From a distinguished literary historian, a look at Gustave Flaubert and his correspondence with George Sand during France's "terrible year"--summer 1870 through spring 1871
From the summer of 1870 through the spring of 1871, France suffered a humiliating defeat in its war against Prussia and witnessed bloody class warfare that culminated in the crushing of the Paris Commune. In Flaubert in the Ruins of Paris, Peter Brooks examines why Flaubert thought his recently published novel, Sentimental Education, was prophetic of the upheavals in France during this "terrible year," and how Flaubert's life and that of his compatriots were changed forever.
Brooks uses letters between Flaubert and his novelist friend and confidante George Sand to tell the story of Flaubert and his work, exploring his political commitments and his understanding of war, occupation, insurrection, and bloody political repression. Interweaving history, art history, and literary criticism-from Flaubert's magnificent novel of historical despair, to the building of the reactionary monument the Sacré-Coeur on Paris's highest summit, to the emergence of photography as historical witness-Brooks sheds new light on the pivotal moment when France redefined herself for the modern world.

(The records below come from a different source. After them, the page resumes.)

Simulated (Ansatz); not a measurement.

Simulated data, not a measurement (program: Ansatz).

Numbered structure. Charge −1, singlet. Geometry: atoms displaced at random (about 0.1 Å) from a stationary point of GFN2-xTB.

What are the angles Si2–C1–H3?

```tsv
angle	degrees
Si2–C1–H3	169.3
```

Brooks (Enigmas of Identity) has written an intricate examination of Gustave Flaubert's novel Sentimental Education against the backdrop of what is known in France as "the terrible year" summer 1870 through spring 1871 when the country suffered defeat by Prussia, followed by bloody internal strife. This multi-layered book is the perfect companion piece while reading Flaubert's novel. Through intimate correspondence between Flaubert and author George Sands, Brooks explores how their personal struggles during a tragic time gives perspective on "what history will do to your life." One intriguing detail here about Sentimental Education published in 1869 is that Flaubert believed its plot anticipated the terrible year, remarking that, had the book been better received and understood, it might have helped avert France's upheaval. In the midst of recounting momentous historical events, Brooks includes small but meaningful details of Flaubert and Sands's relationship and Flaubert's efforts to "reorganize his life at age 50." Students of Flaubert or of history will enjoy exploring this book's insights into one of the 19th century's greatest writers.